Story By: Ron Marz
Art By: Laura Braga
Behind a glorious Marc Silvestri cover, the current arc for Witchblade comes to a close.
A while a go, I reviewed the first part of this story, back in Witchblade #182 and described my thoughts as being whelmed. Looking back, and with the benefit of seeing the whole story, I am glad to have seen how it ended, although at this point, I will say I was right.
Despite seeing off the Big Bad last issue, Sara is in possession of a book that casts more than a little doubt on her supernatural boss. Has Sara been conned and taken advantage off? This issue sees the conclusion, which you may expect to discover, deals with the ramifications of last issues battle.
I find myself quietly enjoying Ron Marz script. Sure, it sounds a little “Buffy” at times, but thanks to shows like the aforementioned Buffy and Angel, we come to expect that. Sara is one of those rare things that comic book commentators are saying don’t exist. A strong female character. This strength has nothing to do with her Witchblade or the sometimes lack of clothing. It comes from always looking to do the right thing, regardless of how hard that is; about always putting one foot in front of the other even when it appears the movement is a reverse course. Marz captures this element well throughout the issue.

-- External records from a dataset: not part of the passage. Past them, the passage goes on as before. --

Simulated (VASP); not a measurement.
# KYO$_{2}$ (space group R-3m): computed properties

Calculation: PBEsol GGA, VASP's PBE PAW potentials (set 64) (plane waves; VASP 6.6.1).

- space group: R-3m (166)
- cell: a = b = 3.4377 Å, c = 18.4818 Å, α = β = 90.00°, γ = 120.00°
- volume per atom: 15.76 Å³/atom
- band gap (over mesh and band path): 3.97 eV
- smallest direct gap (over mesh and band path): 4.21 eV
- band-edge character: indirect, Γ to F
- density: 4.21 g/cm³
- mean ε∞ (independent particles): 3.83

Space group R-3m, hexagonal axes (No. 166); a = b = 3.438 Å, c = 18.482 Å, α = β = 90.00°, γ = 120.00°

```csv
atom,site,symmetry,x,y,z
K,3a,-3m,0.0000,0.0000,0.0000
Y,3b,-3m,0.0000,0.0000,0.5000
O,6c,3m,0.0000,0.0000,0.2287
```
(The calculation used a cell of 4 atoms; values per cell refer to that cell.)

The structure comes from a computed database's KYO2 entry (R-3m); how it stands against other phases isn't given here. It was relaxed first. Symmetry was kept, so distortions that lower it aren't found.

Maan House artwork still looks a tad inconsistent although this is mainly in the action sequences where some of the angles used don’t really add any motion through the panel. Where House is stronger is the quieter moments, the set up panels and the overall panel structure across the pages. Colors are again by Betsy Gonia whose choices around bold strong colors adds vibrancy to the magic element of the book which may seem lacking in Houses pencils and inks.
To some extent, this issue has helped me see why this character is so popular. There is a level of competency around the proceedings, of which with a bit more flair, would increase my enjoyment. There is also that cover by Silvestri, who is in my top three X-Men artists of all time, (controversy moment ahead, Jim Lee is fourth), which adds a level of quality to the book.